My folks took each of us to the Magic Kingdom for the first time ON our third birthday. It was a special day with just my folks and no siblings (not that siblings would’ve crashed my party–I’m the oldest!). I rode Space Mountain for the first time and wouldn’t touch a roller coaster for a good ten years after the traumatizing experience. And yet, my not-so-inner eight-year-old still loves visiting “the happiest place on earth” whenever the mood strikes.
I had plans to meet my cousin and her daughter at Disneyland this weekend. We were going to the Festival of Holidays to enjoy the Christmas lights and garlands all over the parks and to eat our way through Disney California Adventures’ international food kiosks. At the last minute they had to cancel, but I decided to go anyway. I’ve been wanting to photograph the Mark Twain at night, all lit up, with Big Thunder Mountain illuminated in the background. So I switched out the dead camera battery for a charged one (important picture-taking detail!), packed up the camera bag, attached my tripod, and set off for the park. For the record, tripods are allowed into the park as long as they will fit into a standard sized backpack. My camera bag is a sling pack and smaller than a standard backpack, so I was good. In fact, when they checked everything out and searched my bag, the security personnel told me they’d like to hug me and use me as an advertisement for following the website’s instructions (always check before lugging a tripod into a location).
Now, night shots aren’t my forte… possibly because I do most, if not all, of my adjustments post production because… former graphic designer. I fully understand the concepts of exposure and light, but understanding is not the same as application. I struggle with applying my understanding to ISO and f-stops. But I figure I’m never going to be too old to learn stuff, so I still like to experiment. I had a great time at the park by myself (I’m an introvert, don’t feel sorry for me!)… I enjoyed some fantastic–FAN-TAS-TIC–vittles at DCA and then marched across the quad to the original park and made my way to New Orleans Square. The rail on the edge of the water was devoid of people so I unpacked my tripod and set up my camera. I hooked up my remote (to avoid jiggling the camera) and adjusted the settings. I am not exaggerating when I tell you the exposures took twenty seconds. But I got a full reflection of the Mark Twain’s lights and Big Thunder in the water. Too bad the ducks were muddying the water or the reflections would’ve been as clear as the steamboat itself. Needless to say, I was very pleased!
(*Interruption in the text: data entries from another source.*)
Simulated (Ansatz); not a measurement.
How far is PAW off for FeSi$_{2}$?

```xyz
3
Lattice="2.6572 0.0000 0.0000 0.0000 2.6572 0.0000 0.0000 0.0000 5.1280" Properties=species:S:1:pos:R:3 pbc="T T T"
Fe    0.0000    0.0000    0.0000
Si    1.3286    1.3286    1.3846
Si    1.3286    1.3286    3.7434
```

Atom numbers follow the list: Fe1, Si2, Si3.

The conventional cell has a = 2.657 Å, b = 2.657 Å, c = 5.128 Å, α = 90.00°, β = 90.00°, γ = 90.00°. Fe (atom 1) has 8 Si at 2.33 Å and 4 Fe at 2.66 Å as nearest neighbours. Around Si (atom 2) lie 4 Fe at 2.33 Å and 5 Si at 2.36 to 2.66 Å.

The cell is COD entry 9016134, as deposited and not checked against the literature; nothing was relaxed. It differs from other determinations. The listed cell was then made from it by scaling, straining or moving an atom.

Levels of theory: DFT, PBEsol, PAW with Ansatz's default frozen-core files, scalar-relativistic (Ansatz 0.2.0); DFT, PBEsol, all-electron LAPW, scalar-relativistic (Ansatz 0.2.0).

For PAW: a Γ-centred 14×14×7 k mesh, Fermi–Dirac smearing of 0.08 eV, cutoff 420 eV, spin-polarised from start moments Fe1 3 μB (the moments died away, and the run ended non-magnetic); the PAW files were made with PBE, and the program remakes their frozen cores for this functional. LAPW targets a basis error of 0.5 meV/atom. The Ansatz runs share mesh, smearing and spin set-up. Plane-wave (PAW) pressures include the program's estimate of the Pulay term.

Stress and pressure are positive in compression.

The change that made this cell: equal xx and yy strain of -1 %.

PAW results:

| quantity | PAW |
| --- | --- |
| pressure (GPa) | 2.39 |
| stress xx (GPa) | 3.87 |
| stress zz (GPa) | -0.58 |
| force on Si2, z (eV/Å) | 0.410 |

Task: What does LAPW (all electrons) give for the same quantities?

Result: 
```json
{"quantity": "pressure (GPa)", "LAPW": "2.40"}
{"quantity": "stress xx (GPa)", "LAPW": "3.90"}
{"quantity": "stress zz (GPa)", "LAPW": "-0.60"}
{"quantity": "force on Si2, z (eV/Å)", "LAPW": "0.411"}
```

Once I took my fill of pictures in that region, I started meandering toward the exit. Tactical error. The Candlelight performance was preparing to start. Oops. Massive logjam of people and I wasn’t on the side allowed to exit. As such, I found a corner and nestled in to watch the show. It involves a full orchestra, choir, and herald trumpets, so it’s not like my classical music loving self was hating it. I also pulled out my camera to obtain some photos listened in.
After the concert concluded, I remained sitting on the doorstep on Main Street as the sea of humanity began moving hither and to, waiting for the rush to die down. I wasn’t in a position to pull out the tripod, so I grabbed my camera and set it on the rail to hold steady. I took a handful of pictures from different angles. The exposures didn’t take twenty seconds as Main Street has far more lighting that New Orleans Square, but they still took about seven or eight seconds each.
One of my favorite things about the Christmas season are the lights. They make my eight-year-old self so happy! (Especially when twinklers are involved.) I wanted a photo of the street lamp, which is quite Dickensian, with the various lights, but when I got home, I expected to see exceptionally blurry people at the bottoms of my photos.
Turns out that between the speed people were walking and the length of the exposures, only ghosted images of mankind remained.
With the exception of this photo.
The photo is crazy. A complete serendipity! She’s just kind of caught in the moment, if you will. But if I’d blinked–or twitched, as it were–the moment would’ve been lost in a smear of squiggly lights and the unknown woman’s face wouldn’t have been captured. Or if she’d moved and walked away… gone. The moment missed.
I’m continuing to learn more and more about photography and how to get the shots I want, without involving as much post-production work. This photo had a very minor contrast adjustment… other than that, what you see is what I shot. That makes me inordinately proud. It’s clear, color and lighting are good, definition of the subject(s) is good, the composition is dynamic with foreground, background, and placement. And it’s interesting to me.
Much better than just a shot of a Christmas tree with Christmas lights.